There are few of us that ever escape to the quietness of a book or the serenity of a meadow or stream. Only 30% of the population reads books and less are likely to take a ride in the country like we did when I was a kid. The mind requires stillness at times to keep up with itself. I tell myself that every day, but instead I think I need to write another article for my blog! Or I have to do something to promote my book! Or I have to fix this or that. I need to help with my grandkids, answer an email, clean the garage, and declutter the house….whew! How can I take time out to chill?
This is not only true for you as a parent, but for your kids. They need time to read and play. But often parents are rushing them from one activity to another. From work, to home, to the ball field, to the smartphone, to piano lessons, to fast food-to bills, to bed, to a few hours of sleep, and then do it all again. For twenty three years, I also spent 15-20 weekends a year serving in the Air National Guard. It’s likely you have commitments on the weekends also! When is there time to teach, mentor and connect?
Too much information--which is too readily available on today’s technical devices is stealing our imaginations and self-identity. Unfortunately, most of us also choose trash information when there is so much valuable information that is available. Those of us that are old enough remember the relatively simpler times that allowed for more time between activities and protection from the blast constant awareness of information, most of which is useless to us. Our children think this lifestyle is normal—and for them it is! Yes, it sounds like the good old days (only 20-30 year ago) were better. Not true regarding choices and technology, but certainly true if you consider simplicity as better for the psyche.
If you have values you want to teach your children, you now have competition. They listen to friends who are influential. Nothing new about that but what they say is often mistranslated or misunderstood and what our friends think they know has exploded. The Internet has views your children hear that you can’t counter if you are unaware of what they are watching or reading. Standards of conduct are devalued and indecency sells, making it more prevalent and numbing to the senses.
Children’s dependency on their parents is nothing like it used to be. To make the point, parents used to teach their kids how to build a barn or sew a dress. Now kids teach their parents how to set up a wireless network or how to do ‘FaceTime’ or use ‘Pandora”. This switch takes away the ‘awe’ kids had for their parents. Less awe means earning more respect from them. How do we do this?
This all may be at its worse in the United States.
From, “The Power of Dadhood: Be the Father Your Child Needs”
In February 2007, the United Nations Children’s Emergency Fund (UNICEF) released a report that said, among the twenty-one wealthiest nations, the United States was the worst place to raise a child. The United States ranked low on the scale regarding children who eat and talk frequently with their families and had the highest proportion of children living in single-parent families. Single-parenthood was associated with “a greater risk of dropping out of school, of leaving home early, of poorer health, of low skills, and of low pay.”
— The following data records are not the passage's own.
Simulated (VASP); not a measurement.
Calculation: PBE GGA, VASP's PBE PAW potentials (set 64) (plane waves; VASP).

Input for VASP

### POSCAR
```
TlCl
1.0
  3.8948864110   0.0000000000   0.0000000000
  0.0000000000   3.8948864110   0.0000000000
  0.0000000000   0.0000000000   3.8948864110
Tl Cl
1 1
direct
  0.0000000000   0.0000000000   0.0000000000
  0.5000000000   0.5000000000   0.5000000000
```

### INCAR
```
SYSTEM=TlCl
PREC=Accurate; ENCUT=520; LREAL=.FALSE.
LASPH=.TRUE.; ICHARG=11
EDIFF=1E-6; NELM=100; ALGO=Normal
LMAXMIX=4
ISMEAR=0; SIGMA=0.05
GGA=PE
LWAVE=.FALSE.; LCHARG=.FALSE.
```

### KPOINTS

Conversely, the study revealed that children in the Netherlands, Spain, and Greece “were the happiest,” and children of the Netherlands, Spain, and Portugal “spent the most time with their families and friends.” The evidence in the Netherlands and Spain supports the obvious: children’s welfare—their health and happiness—is greatly enhanced by involvement with those they love.
A partial explanation of the report’s low ranking of the United States is the competitive nature in the job market, making adults less available to their children. Jonathan Bradshaw, one of the authors of the study, stated, “The findings we got today are a consequence of long-term underinvestment in children. They [the United States and also the United Kingdom, which ranked next to last] don’t invest as much in children as continental European countries do.” (Farley)
When economic conditions weaken, parental attention suffers as fathers and mothers look for work or struggle to make ends meet. Men’s competitive nature to get work trumps their nature to nurture.
The purpose of this article is awareness. If your children are swaying from your standards and desired direction, look to these as a few of the reasons.
- Lack of one-on-one time with parents.
- The availability of technology and the information, good and bad, therein.
- The abundance of unsolicited opinions of others before your children can determine right from wrong, good from bad, on their own.
- Not enough down time (or too much down time for a few).
- Fewer family times together going to church or grandma’s house.
There have always been factors that change over the years making it tough to parent. Some core factors remain from generation to generation, but other challenges appear. The challenges of today are tough because they test a parent’s influence. Respect and social standing of parents with regard to their children is being tested. We as parents must endeavor to keep up with our children both socially and technologically! Good luck!